Saturday, February 28, 2009

The Bush Legacy: the Religion and Poltics of Division


Maybe in another world, another time, Bush might have made a decent president, but he was doomed to be divisive given his unwitting (?) alignment with evangelical Christianity, which in its many variations, tends to draw dark lines defining who’s in and who’s out.

Long a tradition focused on “the lost” and then efforts to convert them, most evangelical Christians have come to see the world in terms of their correctness, their closeness to God, and most everyone else’s error – an “error” that runs deep in all categories, suggesting there is little or nothing of value in anything related to “the lost.”

These firm boundaries of “lost and found” were hardened in the years following the Cane Ridge, Kentucky revival of 1801. Originally a celebration of God’s love and the joys of Christian fellowship, later decades witnessed the emergence of a hardcore fundamentalism, hardened all the more in late 1800s in the “fundamentalist – modernist” conflicts over science and the Bible. These conflicts intensified through the early decades of the 20th century, culminating in the Scopes Trial in Tennessee.

After the emergence of the megachurch movement in the 1980s and the earlier decline in mainline churches beginning in the 60s, there was a sense that evangelicals could do no wrong, being, in fact, God’s chosen force to uphold the gospel and maintain the purity of the faith. With their eager embrace of technology, evangelicals quickly stepped to the center of the stage while mainline Christians slinked away and sulked, scrambling to find themselves and a reason to be.

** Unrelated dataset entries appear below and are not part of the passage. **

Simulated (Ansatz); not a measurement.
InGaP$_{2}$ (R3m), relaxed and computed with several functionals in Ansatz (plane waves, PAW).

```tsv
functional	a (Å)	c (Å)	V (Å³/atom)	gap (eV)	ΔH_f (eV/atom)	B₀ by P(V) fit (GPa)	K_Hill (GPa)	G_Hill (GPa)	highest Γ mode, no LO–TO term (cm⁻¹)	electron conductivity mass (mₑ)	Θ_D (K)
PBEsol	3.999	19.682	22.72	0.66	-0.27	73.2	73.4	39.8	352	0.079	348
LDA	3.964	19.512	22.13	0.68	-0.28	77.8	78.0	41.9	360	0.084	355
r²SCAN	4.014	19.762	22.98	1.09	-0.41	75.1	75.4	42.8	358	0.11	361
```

Within the evangelical movement, several strains: one, represented by Billy Graham, a gentle-souled person who unapologetically preached Christ and conversion in a simple and winsome fashion. But there emerged another stream represented by Dobson’s Focus on the Family and preachers like Jerry Falwell and D. James Kennedy with roots in a hardcore revivalism building in the south during much of the early 20th century. They began to draw hard lines defined by a few social issues: abortion, homosexuality and creationism vs. evolution.

These hardcore folks found the welcome mat out with Reagan’s election. The man defeated by Reagan, Jimmy Carter, represented the strain associated with Graham – a warm-hearted Christianity that loved Jesus, but without the rancor and judgment found in the likes of Dobson. With Carter’s defeat and Reagan’s victory, the death knell was sounded for this gentler version of Christian faith.

Though Reagan would not have counted himself in this camp, Reagan and his handlers quickly recognized the political value and power of this emerging hardcore Christianity.

Throughout the 80s and 90s, this religio-political alliance grew stronger, embracing more and more the strategy of division along the fault lines noted above. You were either in or out; gray areas do not exist in this kind of thinking.

With Dobson’s recent resignation and the death of Falwell and Kennedy and the election of Obama, we are witnessing a revival of an earlier politics and Christian faith – there are gray areas, and plenty of them, and we’re all in this together. We forge bonds with one another above and through the issues that would otherwise divide.

The gentleness and Christ-centeredness of a Billy Graham and the visionary leadership of a Jimmy Carter will likely be guiding lights for the next several decades as Christians pick up the battered pieces of a misguided effort even as we seek to heal ourselves politically.

Bush might have been a different man in another era, but we’ll never know, for he was both the product of and a cheerleader for a style of politics and faith that has proved dangerous, if not fatal, to the wellbeing of the soul and the state.

1 comment:

  1. "a style of politics and faith that has proved dangerous, if not fatal, to the wellbeing of the soul and the state."

    Couldn't agree more.

    And the greed that it gave into, the greed that comes from the black and white view that I am right and what I do is right because I am right, and I deserve all the good stuff that comes to those who are right has led to the financial collapse we have seen as well.